Is US force too small? Not in Bush view of Iraq
Critics of administration call for more troops, but polls show a reluctant public.
WASHINGTON — The question is hitting the White House with increasing ferocity: Does the US have enough troops in Iraq to do the job - let alone enough to carry out the global war on terrorism?
A growing chorus of experts and politicians is saying no. They claim that not only are more troops needed to avert chaos and restore order in Iraq, but that the overall strength of the US military must be increased to meet global challenges in the post-9/11 era.

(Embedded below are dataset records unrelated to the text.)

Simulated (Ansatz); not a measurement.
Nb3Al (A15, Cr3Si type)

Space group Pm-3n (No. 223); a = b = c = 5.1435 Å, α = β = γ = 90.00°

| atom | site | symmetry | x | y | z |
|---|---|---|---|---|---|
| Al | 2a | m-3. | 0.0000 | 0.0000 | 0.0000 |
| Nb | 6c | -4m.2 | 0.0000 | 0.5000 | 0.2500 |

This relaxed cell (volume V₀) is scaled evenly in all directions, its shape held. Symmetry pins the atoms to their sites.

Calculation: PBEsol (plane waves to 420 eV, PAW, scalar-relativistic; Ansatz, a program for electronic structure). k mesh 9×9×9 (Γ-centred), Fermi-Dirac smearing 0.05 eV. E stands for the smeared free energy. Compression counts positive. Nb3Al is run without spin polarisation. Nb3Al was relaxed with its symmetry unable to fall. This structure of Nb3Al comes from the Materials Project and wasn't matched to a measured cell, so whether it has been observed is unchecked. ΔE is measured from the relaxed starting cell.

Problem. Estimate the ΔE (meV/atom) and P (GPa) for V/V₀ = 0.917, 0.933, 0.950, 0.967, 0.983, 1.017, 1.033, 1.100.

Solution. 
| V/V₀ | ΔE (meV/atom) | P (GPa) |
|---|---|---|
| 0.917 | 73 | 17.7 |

Despite the mounting pressure, however, the Bush administration believes the US has adequate forces to carry out both tasks. The wildcard in all of this: the public. As the debate over US commitments overseas intensifies, polls show a hardening of American attitudes about the rebuilding effort and about leaving troops in Iraq too long.
A Newsweek poll released this weekend, for instance, shows that a majority of Americans - 55 percent to 40 percent - oppose sending more troops to the country. At the same time, an overwhelming number of Americans favor the US working with the UN to encourage other nations to send more of their soldiers to Iraq - even if it means Washington ceding some authority to the UN.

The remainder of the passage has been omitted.